Grants UKL

Helge Kalleberg and Harry Kalleberg outside the root cellar before the restoration in 2012.

The landowners within a selected cultural landscape may apply for grants for various activities and undertakings. One can apply for means to restore or maintain cultural monuments, listed buildings and old culture-land. The project can also finance various events or actions to enhance dissemination.

Restoration and maintenance are mainly done by the landowners themselves, with the aid of various tradespeople where it is needed.

The rehabilitation of the root cellar at Senegre and the inn at Jøllestø are supported by selected culture landscape.

Carpenter Trond Kolnes on his way into the restored root cellar in 2013.

The root cellar at Senegre

In earlier times it was common to have a root cellar for the storage of potatoes, root vegetables and other foodstuffs. At Senegre they have restored a special root cellar. It’s got a tiled roof and is joined into a stone wall.

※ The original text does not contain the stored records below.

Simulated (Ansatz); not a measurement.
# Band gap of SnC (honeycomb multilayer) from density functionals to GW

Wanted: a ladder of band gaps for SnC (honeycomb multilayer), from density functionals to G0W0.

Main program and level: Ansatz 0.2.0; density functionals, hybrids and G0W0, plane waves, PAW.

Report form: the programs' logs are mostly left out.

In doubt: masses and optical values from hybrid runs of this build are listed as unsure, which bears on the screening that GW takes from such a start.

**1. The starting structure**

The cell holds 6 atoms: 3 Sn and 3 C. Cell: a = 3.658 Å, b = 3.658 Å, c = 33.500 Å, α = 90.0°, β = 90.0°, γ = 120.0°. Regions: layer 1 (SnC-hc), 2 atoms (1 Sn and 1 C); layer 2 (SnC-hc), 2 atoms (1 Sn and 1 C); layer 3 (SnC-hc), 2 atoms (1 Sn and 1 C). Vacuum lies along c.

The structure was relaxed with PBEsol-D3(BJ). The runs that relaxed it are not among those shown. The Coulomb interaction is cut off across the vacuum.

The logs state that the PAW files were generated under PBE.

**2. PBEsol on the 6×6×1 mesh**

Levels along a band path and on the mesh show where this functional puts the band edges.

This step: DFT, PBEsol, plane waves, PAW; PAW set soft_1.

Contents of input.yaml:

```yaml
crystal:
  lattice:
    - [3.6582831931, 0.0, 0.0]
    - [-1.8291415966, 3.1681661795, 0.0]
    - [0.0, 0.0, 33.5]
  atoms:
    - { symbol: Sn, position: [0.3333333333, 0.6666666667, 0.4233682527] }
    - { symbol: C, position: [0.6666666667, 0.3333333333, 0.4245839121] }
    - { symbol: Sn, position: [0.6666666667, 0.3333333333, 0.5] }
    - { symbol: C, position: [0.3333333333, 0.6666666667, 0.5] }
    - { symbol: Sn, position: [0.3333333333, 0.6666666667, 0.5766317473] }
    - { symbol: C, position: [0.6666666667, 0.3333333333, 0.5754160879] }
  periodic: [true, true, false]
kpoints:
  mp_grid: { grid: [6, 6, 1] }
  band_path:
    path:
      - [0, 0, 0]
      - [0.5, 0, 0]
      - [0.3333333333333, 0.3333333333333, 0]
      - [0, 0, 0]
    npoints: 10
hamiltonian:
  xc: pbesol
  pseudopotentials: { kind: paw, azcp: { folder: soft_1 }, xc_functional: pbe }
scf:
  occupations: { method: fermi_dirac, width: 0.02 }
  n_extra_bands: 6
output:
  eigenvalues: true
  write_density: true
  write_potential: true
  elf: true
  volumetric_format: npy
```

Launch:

Root cellars can be constructed in different ways. They are normally buried in the ground, with cemented walls and roof completely surrounded by earth. Common to them all is that they have a floor that makes direct contact with the soil. The moisture and temperature of the earth stabilises the climate in the cellar, so that it is cool in the summer and frost-free in the winter.

The inn at Jøllestø

An inn was established at Jøllestø in the 1770s, and the port at Jølle made it possible to travel westward by boat. Jøllestø was therefore a hub in the traffic going between east and west.

Before the breakwater was built, bad weather could often lead to boats having to stay in harbour. For the inn this was good news, as the travellers needed both food and shelter. The inn was in business until the last half of the 1800s when the road was moved and the traffic disappeared.